My review for the first Ang Babae sa Septic Tank (first published in my blog, and later, in PDI) couldn’t be more glowing—I found it way too short. For this sequel, I found myself looking at my watch and preparing to sleep, except the old dude behind me had beaten me to it and started snoring.
Eugene, who plays herself with what we assume are artistic exaggerations, had barely enough screen time to satiate our appetite for her perfect comic timing and wit.
This time, it was all Eugene. Unfortunately, the screenplay left her with nothing to do except rattle off formulaic suggestions to what was supposed to be a “serious” romantic film penned and to be directed by Ranier (Kean Cipriano). Thus, one-third of the film is devoted to torturing the audience with local romantic comedy banalities that the filmmakers are supposedly railing against.
And this was so boring. Whereas the first movie commented on the state of indie filmmaking and the inclination to exploit the poor (poverty porn), romcoms are hardly anything to be angry about especially compared to the larger issues in the country today.
This self-mockery is what makes “Ang Babae” both comical and enlightening: where does one draw the line between exposing and exploiting the truth? How do you present this truth in an honest way? And why not a musical?

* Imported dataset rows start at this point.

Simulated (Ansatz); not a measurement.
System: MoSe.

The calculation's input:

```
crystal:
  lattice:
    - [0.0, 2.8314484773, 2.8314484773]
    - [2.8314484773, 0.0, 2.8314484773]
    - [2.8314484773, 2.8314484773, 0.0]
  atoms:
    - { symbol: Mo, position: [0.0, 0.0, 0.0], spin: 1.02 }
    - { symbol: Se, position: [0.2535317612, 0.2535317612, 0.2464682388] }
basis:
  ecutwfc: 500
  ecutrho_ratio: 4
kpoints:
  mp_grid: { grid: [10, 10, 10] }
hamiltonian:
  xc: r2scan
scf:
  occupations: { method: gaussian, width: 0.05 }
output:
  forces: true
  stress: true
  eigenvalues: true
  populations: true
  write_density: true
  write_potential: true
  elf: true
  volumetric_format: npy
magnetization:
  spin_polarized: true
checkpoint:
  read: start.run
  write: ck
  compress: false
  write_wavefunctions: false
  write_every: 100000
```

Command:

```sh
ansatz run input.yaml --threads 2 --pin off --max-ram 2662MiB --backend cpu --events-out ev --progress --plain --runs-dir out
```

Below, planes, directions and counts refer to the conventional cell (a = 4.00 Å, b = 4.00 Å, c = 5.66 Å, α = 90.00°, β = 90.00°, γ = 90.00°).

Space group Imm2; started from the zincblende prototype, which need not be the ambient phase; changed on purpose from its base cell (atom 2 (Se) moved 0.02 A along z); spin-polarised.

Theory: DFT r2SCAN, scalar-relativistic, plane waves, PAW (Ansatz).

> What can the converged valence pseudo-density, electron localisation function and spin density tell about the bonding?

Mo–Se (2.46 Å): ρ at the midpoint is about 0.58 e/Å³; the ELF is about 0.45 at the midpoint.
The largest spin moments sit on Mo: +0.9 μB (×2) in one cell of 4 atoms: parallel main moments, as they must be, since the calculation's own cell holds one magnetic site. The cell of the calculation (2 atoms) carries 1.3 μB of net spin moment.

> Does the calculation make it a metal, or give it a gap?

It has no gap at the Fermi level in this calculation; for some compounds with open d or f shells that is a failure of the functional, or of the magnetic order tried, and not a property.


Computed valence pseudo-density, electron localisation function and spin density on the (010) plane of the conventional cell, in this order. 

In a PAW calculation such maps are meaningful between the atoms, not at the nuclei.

And maybe, because there’s ultimately nothing to rage about romcoms (walang panghuhugutan), there wasn’t enough motivation to seek this truth. (Translation: 1.5 hours would be too long to make a competent commentary on local romcoms and writer Chris Martinez knew that.) It was only during the last 20 minutes of the film when Eugene, in a stunning turn of serious acting (because prior to this scene, all she had been doing were sketches), and Kean began to engage in a debate about this “truth” that my brain kicked into first gear and started thinking, but their conversation lasted only for 5 minutes and that was that.
Without leaving a spoiler, I loved the cameos toward the end; I thought how self-assured of them to take on their roles.
My rating: skip this in the MMFF lineup. After this and the Kimmy Dora sequels, Chris has Here Comes the Bride left to botch. I hope he leaves it as it is.